Left in Belgium by the last "tourists" when they finaly went back home?
I visited Belgium over 50 years ago when you had the World's fair.
Its a very nice country but you have some unpleasent neighbors
the mp43 was left behind in the bulge .
the mg34 never left the factory ,it is marked dot 1943 but is not aproved with waffenamt signs . it is also not marked with the davidstar from israel ,so it was put away in storage and never fired a shot !
the mg42 was made in februari 1945 ("dd-DF" markings) so i guess it never left germany...
the maxim 1910 is marked 1943 and is also used in israel in 1948
My best friend since I was six lost his Uncle J. R. in your country February 2, 1945. He came so close to coming back to the family farm. He was a Tank commander that won a silver star while fighting the Nazi's in your country. My Uncle who was his friend, football team mate and fellow soldier came back without a scratch. Go figure.
foy1944 writes: i only collect de legendary german-used weapons .i have never seen a german with the lewis so far...
The Germans did use the Lewis guns along with captured .303 ammo and also converted some to 7.92. I have a Lewis drum in 7.92 made and marked by Mauser GMBH. It fits onto a standard lewis LMG perfectly. No 7.92 Lewis barrels have shown up in the US, and I have never seen or heard of anyother 7.92 drum. From one european collector I know, the suggestion was that the drum was made for the prototype MG13, whcih was drum fed with a Lewis type drum.
I haven't come across any pictures of Germans using Lewis LMGs, and of course, they did put to us every other type of captured small arm.
I would be very interested in seeing a pic of the Star of David on the 1910 if you can provide one. For the collectors in the US who are interested in Maxims, an Israeli marked 1910 is noteworthy! Although we are fairly few in number, our interest in Maxims and specific models and makes is quite strong.
Some of the 1910 collectors are especially interested in the various stamped markings and other marks on the guns. In my estimation, about 1500 to 2000 Russian Maxim 1910s have been imported into the US in the last ten or so years and such a small number out of the total production leaves many questions unanswered.
The two mounted 1910s in the pic are live original guns, both brought into the US prior to 1968. The 1910 to the right is the same year and maker as yours, Izhevsk 1943, but there is no possible way to know its history aside from its import into the US in 1955 and then its movement from owner to owner. There are no marks on either gun to indicate useage by other armies.
Anyway, any help you can provide is welcome and appreciated.
i tried to make a good picture of the star ,so here it is .

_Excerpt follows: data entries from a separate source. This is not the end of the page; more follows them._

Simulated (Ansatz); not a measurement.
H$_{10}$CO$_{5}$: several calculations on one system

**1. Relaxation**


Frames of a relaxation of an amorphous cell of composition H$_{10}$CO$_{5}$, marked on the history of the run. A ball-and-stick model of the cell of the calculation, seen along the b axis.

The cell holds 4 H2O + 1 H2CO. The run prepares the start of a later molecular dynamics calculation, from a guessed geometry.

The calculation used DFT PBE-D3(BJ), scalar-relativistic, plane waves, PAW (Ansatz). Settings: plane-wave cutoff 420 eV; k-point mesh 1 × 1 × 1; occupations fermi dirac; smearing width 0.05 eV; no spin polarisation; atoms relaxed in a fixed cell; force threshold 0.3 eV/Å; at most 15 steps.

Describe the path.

i found 3 stars in total .
-on the bold
-on the iron piece that hold's the bolt
-on the rotating piece that puls the bold backwards
sorry for the bad picture ,but it is difficult to make it ,the stars are realy small and the metal is shiny
the picture is from the rotating piece ,that is not shiny .
foy1944; thanks very much for taking the picture. As you note it is very small and hard to see. Is it possible to take another picture and post a larger version of it? the pic is very small so the image in the pic is too small to see exactly what it looks like.
Having seen amny different Israeli marks that are the Star of David, I'll have to say that the pic doesn't really look like the others that I've seen. but, wihtout a clear pic it is hard to say what it is....
I was referring to MGs used by the Germans in WWII since those are the weapons that foy1944 appears to be interested in, but I didn't make that clear. During WWII the germans used the Chauchat under the model designation MG156(f) and also used the 1914 Hotchkiss. I imagine that after they invaded France they had a large supply of 8 Lebel to use along with eveything else to keep such guns functioning.
The Vickers range scales are interesting in that they all double up with different calibers on each side. I have a varioety of different scales. The 7.92 often have .303 MkVII on the other side.